I was lucky enough to be a judge in the DC Water Green Infrastructure Design Challenge, which meant that I got the chance to review the GI designs submitted in this event and provide feedback and input on who should be selected to receive one of the awards and possibly get a chance to move on to the implementation phase of the competition. Good stuff. The pic above shows DC Water General Manager, George Hawkins, who emceed the event – one cannot say enough good things about George’s role in the water sector and his ability to articulate a strong and clear message on the importance of water, motivate the seemingly unmotivatible (sp?), and reduce the cynicism in the sector overall. He’s the rare breed of visionary who is grounded in reality and with the rare gift to communicate concisely and effectively.
On a related, I got a chance to see George in action as he rolled out DC Water’s GI Plan shortly after the competition event was held, and then ended up in a meeting with him a few days later. In the later meeting, George made a point that, while not technically earth shattering, is one that I hadn’t thought of in the light he presented it and not nearly as passionately as he laid it out. His point was this – the lack of innovation in the drinking water sector is somewhat understandable. I mean, you make a mistake, and people either a) don’t have water to drink, or b) the water they drink is bad and bad things result. So what’s the incentive to try new things here? Of course, there are arguments for sustainability, water conservation and efficiency, etc., but the point is that the deck is stacked against you to a certain degree as a manager of a drinking water utility. Wastewater is not much better – try something new that fails here and you have high volumes of raw or poorly-treated sewage in your receiving waters or you have a system that backs-up into houses and businesses – neither is a great result.
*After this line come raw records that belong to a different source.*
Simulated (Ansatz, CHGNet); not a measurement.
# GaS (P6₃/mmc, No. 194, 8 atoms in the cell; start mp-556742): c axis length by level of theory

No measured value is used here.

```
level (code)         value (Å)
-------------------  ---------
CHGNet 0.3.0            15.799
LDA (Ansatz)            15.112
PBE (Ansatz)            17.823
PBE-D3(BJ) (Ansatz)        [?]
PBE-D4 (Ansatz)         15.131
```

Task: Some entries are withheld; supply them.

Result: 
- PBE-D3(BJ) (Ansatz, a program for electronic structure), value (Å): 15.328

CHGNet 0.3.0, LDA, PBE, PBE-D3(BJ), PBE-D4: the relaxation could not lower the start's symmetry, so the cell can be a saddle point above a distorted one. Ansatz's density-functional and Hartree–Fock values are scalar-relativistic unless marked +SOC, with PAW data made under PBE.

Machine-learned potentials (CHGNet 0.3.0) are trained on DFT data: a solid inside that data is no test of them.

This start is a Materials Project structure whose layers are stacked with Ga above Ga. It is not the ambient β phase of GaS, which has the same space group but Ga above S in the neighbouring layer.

Being a master communicator, George framed this in terms of pop culture – for instance, he cited Reebok’s first campaign to mainstream sneakers as fashion back in the early 80’s, which failed (and then succeeded wildly not to much later by Nike’s Air Jordan campaign), and another 80’s failure in marketing – New Coke. These two examples highlight the fact that the private sector can produce innovations that are allowed to fail (if they can absorb the failure, that is, financially), but the water sector doesn’t have that freedom. I’m going to take his argument one step further here and argue that while the drinking and wastewater sectors have challenges to innovation as mentioned above, stormwater does not have the same pressures of delivering a consistent service day-in and day-out. As Andy Reese, the great seer in stormwater, has said – if it’s not raining out today, all stormwater infrastructure is operating 100% perfectly. And let’s look at the track record in the stormwater sector – it ain’t great. Practices are often not constructed properly, are mis-placed on projects, or not even constructed at all. And even when they are constructed properly, many do not/have not functioned to a high degree of efficiency or performance. We deserve better, and frankly with the leeway we’re given on things compared with the rest of the water sector, there is little reason for innovation to NOT occur.
The most limiting factor for innovation in stormwater, in my opinion, is money. And this is tied to the perceived value of stormwater treatment. So while innovation is hampered by the need for the drinking and wastewater sectors to provide service 24 hours a day and 365 days a year, it is EXACTLY the fact that we need these services so badly that we will pour great sums of money into this infrastructure. Before my friends in the water/wastewater sector throw virtual tomatoes (Dan Quayle spelling) at the screen, let me say that whatever money goes into these sectors is still WAY below what it needs to be – which spells out all the more the fact that stormwater management is under-valued, as in many instances, the money going towards stormwater is an order of magnitude – or less – of that going into wastewater. If we could correct this somehow, we would start to see more research and a higher bar of performance expected from stormwater practices and programs. As we know, however, many efforts to raise funds through stormwater utilities or similar frameworks are belittled and reduced down to absurd arguments, such as “taxing the rain” and other nonsensical labels. The fight continues, and will continue, but hopefully we can start to align the need with the investment in the stormwater sector – and that goes for the water sector as a whole, as George Hawkins will point out, their utility supports every single business and household in the District – without water, where would anyone be?